IIRC it puts a user owned directory inside the root. I have no clue what the total implications are in respect to privacy and security.
None.
The last time I looked the NIX solution to secure boot keys was to disable secure boot
Are we talking about Nix or NixOS here now? These are entirely different things.
Nix on non-NixOS does not care whether that OS can do secure boot or not.
As for NixOS: https://github.com/nix-community/lanzaboote
(Not sure what you’d actually want to achieve with “secure” boot as it doesn’t protect you against anything on its own.)
The idea of leaving it up to the user to figure out keys and self signing was a giant red flag for me.
The current support for secure boot in NixOS is rather experimental still. It’s the same as any other distro that hasn’t applied to RedHat to get their shim signed with a M$-trusted key, so I don’t really see your point here.
That aspect is also being worked on as we speak.
I didn’t care to figure out Keytool on my own to boot into UEFI and try to change them by force. That knocked NIX off my list of complete distros to run.
That’s your ignorance’s fault, not any distro’s. If you can’t be bothered to plug in your own keys, you limit yourself to the set of distros that are indirectly officially approved by M$.
I also ran arch for a few weeks once and am now extremely skeptical of any distro that presents anything that hints at “you figure it out yourself” complications for basic function. After Arch I went to Gentoo back when the Sakaki guide still worked and that was much more my style. I had something that just works, and made extra complications much more approachable. Specifically, I found documented entry points on things I didn’t understand, approached in ways I found useful.
If you need your hand held, the Nix ecosystem won’t be for you. It’s not really approachable by people who can’t research things in its current state.
Nothing wrong with that but Nix just isn’t at the point where mere mortals can reasonably be expected to be able to use it.

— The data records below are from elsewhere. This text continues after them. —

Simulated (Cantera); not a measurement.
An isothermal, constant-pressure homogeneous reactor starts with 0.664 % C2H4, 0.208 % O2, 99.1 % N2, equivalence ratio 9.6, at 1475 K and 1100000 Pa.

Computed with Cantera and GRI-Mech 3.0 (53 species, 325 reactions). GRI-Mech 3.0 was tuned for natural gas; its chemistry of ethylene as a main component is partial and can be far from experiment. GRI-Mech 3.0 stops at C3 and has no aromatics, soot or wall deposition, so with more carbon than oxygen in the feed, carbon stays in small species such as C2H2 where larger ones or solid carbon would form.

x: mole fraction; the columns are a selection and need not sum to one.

Because the projects I want to contribute to are on Github, not some other forge. Also, I don’t want to create accounts on dozens of forges; each with their own settings and whatever; I also don’t want to have to put contributors to my projects through that, so if I want external contributors, Github is pretty much my only choice.
I don’t like it but until federation between forges is a thing, Github it is.